Leonard Rosen's primary career is teaching. He's taught writing at Harvard and written a textbook on writing. All Cry Chaos is his first published novel and to was met with much acclaim. He has since written a prequel, The Tenth Witness. Botn novels feature Interpol agent Henri Poincaré.
Here's the publisher's summary for All Cry Chaos:
The action begins when mathematician James Fenster is assassinated on the eve of a long-scheduled speech at a World Trade Organization meeting. The hit is as elegant as it is bizarre. Fenster’s Amsterdam hotel room is incinerated, yet the rest of the building remains intact. The murder trail leads veteran Interpol agent Henri Poincaré on a high-stakes, world-crossing quest for answers.
Together with his chain-smoking, bon vivant colleague, Serge Laurent, Poincaré pursues a long list of suspects: the Peruvian leader of the Indigenous Liberation Front, Rapture-crazed militants, a hedge-fund director, Fenster’s elusive ex-fiancée, and a graduate student in mathematics. Poincaré begins to make progress in America, but there is a prodigious hatred trained on him—some unfinished business from a terrifying former genocide case—and he is called back to Europe to face the unfathomable. Stripped down and in despair, tested like Job, he realizes the two cases might be connected—and he might be the link.

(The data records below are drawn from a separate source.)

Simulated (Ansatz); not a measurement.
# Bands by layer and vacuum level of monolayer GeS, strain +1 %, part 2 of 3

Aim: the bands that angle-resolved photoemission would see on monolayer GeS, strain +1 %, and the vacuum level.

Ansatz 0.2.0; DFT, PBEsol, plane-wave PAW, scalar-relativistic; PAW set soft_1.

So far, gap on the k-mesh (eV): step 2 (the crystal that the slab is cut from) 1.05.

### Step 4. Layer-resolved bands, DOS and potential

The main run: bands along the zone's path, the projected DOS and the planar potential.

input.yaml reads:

This is a difficult book to recommend. The basic story is really compelling but there were a number of side stories that I felt took away from the main storyline: the murder of James Fenster. There are actually periods of months when the case gets no attention while another storyline is followed. The main story would stand well on its own. Because of the jumping back and forth and the missed weeks and months of activity, I found it difficult to stay involved in this book. The characters are compelling but there are too many of them creating too much static. I think this story could have profited from editing down the story lines a bit.
I did stick with it until the end and was glad I did but I wouldn't put it in my top-100 list of books to read.
Grover Gardner narrates the book and does an excellent job, as always.